To start with, I have already read various postings on dealing with what seem like relatively small SVN corruptions. I am posting this because we are concerned that the sheer number of corruptions implies our methodology is flawed or alternatively our recovery options leading to success are more limited.
We are currently running a VisualSVN 2.1.3 repository (SVN 1.6.12) that is approximately 8 years old with approximately 50,000 revisions running on a windows file share for FSFS backing. Based on VSVN history, it is highly likely that the very early portion of the repository was running on a prior version of VSVN since the earliest revisions predate the currently running version release date.
The repository has many subprojects. People tend to work on a subtree rather than the entire repo.
As part of upgrading some of our internal tools and infrastructure we encountered various industry standard tools reporting the missing trailing newline issue on the repo unless we limited them to the last 1500 or so revisions. It is critical to note, that until we ran these tools there was nothing indicating any issue to the dev team on a day to day basis.
So we started running svnadmin verify which immediately highligted the 3rd commit as invalid, and the 4th, and the 11th and so on. After a while of attempting to manually find the good point, we wrote a script to call svnadmin verify -r X on each individual revision.

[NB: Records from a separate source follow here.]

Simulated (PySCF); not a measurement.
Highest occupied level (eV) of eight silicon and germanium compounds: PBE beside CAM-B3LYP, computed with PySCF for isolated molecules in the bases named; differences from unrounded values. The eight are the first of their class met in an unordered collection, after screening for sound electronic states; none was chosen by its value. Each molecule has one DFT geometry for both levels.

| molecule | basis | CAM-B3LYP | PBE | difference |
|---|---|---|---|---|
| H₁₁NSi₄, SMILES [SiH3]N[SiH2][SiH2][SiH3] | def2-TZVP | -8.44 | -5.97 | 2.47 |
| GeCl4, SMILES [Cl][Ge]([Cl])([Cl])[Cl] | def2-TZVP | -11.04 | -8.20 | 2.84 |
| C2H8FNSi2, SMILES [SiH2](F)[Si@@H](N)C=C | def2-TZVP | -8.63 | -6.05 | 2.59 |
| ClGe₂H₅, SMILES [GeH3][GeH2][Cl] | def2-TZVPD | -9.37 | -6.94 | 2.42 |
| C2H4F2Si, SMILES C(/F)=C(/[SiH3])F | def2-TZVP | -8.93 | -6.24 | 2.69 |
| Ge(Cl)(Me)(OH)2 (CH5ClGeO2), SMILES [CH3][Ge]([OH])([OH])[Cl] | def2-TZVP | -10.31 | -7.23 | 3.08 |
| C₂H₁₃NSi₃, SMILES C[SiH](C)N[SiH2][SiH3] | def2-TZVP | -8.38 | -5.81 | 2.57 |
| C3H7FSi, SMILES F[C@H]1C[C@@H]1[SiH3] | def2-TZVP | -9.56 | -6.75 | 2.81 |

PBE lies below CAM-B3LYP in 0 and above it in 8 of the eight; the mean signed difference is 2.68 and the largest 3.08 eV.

In the end it reports that over 1,000 of our commits are non-verifiable (we realize that 1 bad revision will also force the next revision for any of the impacted files to also be non-verifiable, at a minimum doubling the corrpution count). The corruptions are scattered across the bulk of the timeline, from 8 years ago to mostly 6 years ago (there is one bad commit in the last 2 years)
- This seems rather high for a repository that for the most part appears to be functioning - is there a flaw in our verification plan?
- Assuming not, this seems like a high number, and the only articles we could find on the topic imply big commits could be a problem, but we seem to have a much more frequent issue than big commits.
At this point, we have only completed the verification phase to identify the bad revisions, but are not yet clear on which code is impacted. It may be all the corruptions are on dead projects/branches, or not.
We are looking to see which methodology is recommended based on the number of corruptions/size of repository. All recovery options include upgrading to a newer VSVN version and improving our SVN maintenance practices.
Option A - Incremental Dump/Load/Compare - now that we have identified all the bad revisions we could do incremental dumps skipping the bad ones. We can then load this dump into a new repo, svn diff the two repos and see what doesn't match and patch the remaining differences. We would lose some history, but depending on corruption specifics we could either be manually patching a LOT of files or maybe very few depending on if they are relevant anymore. But a lot of manual work.
Option B - Export/Import - attempt to export the current revision of repo into a new repo, losing all the history. Would still do a compare for sanity but would not anticipate a lot of diffs.
Option C?
Thank you!